A British engineering and project management firm, Process and Industrial Developments limited (P&ID), has dragged the Federal Government of Nigeria before a United States District court in Colombia to enforce an arbitral award of $8.9 billion against the latter.
In 2013, a three-man arbitration panel, constituted under the rules of the Arbitration Act 1996 (England and Wales) and the Nigerian Arbitration and Conciliation Act (CAP A18 LFN 2004), awarded $6.6 billion in favour of P&ID. That award has since attracted an additional $2.3 billion in accumulated interest at 7 per cent rate per annum over more than five years it remained unsettled.
According to the suit, P&ID is praying the court to make the Nigerian Government to pay the said sum, which was awarded in an earlier court ruling after the government failed to fulfill its end of an agreement reached in 2010. The Ministry of Petroleum Resources and P&ID had entered into a 20 years agreement to “help Nigeria harness its abundant natural gas reserves to solve the growing electricity crisis”.
Details of the Agreement
P&ID had agreed to build necessary facilities to help refine Nigeria’s associated natural gas or wet gas into non-associated natural gas or lean, which would then be used to power the national electric grid in the country.

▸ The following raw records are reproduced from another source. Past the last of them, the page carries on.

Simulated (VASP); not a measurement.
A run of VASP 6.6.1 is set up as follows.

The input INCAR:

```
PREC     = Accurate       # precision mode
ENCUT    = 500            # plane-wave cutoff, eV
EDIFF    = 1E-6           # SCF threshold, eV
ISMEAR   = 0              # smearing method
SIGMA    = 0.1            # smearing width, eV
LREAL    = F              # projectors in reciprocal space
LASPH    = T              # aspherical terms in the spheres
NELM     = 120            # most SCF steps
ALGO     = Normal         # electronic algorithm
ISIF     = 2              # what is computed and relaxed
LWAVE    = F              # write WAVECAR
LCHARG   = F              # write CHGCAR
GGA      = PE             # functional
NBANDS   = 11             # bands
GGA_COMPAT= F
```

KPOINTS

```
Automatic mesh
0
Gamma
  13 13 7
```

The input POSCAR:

The agreement states that in refining the wet gas into lean gas, it was to strip the wet gas of heavy hydrocarbons known as Natural Gas Liquids, which makes wet gas unsuitable for electricity generation. P&ID would be permitted to retain the stripped NGLs as its compensation, which it would sell to get its own income from the project.
According to P&ID, it was agreed that while it built the necessary facilities, Nigeria would supply it with 400 million standard cubic feet of wet gas per day over a period of 20 years.
Why the project failed
P&ID explained that the project collapsed because Nigeria failed to supply them with the agreed daily quantity of wet gas and complete the construction of necessary infrastructure to transport the wet gas to their operation site in Calabar.
“In particular, Nigeria never completed the Adanga Pipeline, which was intended to carry wet gas to the Calabar site where P&ID was to build the gas processing facilities.”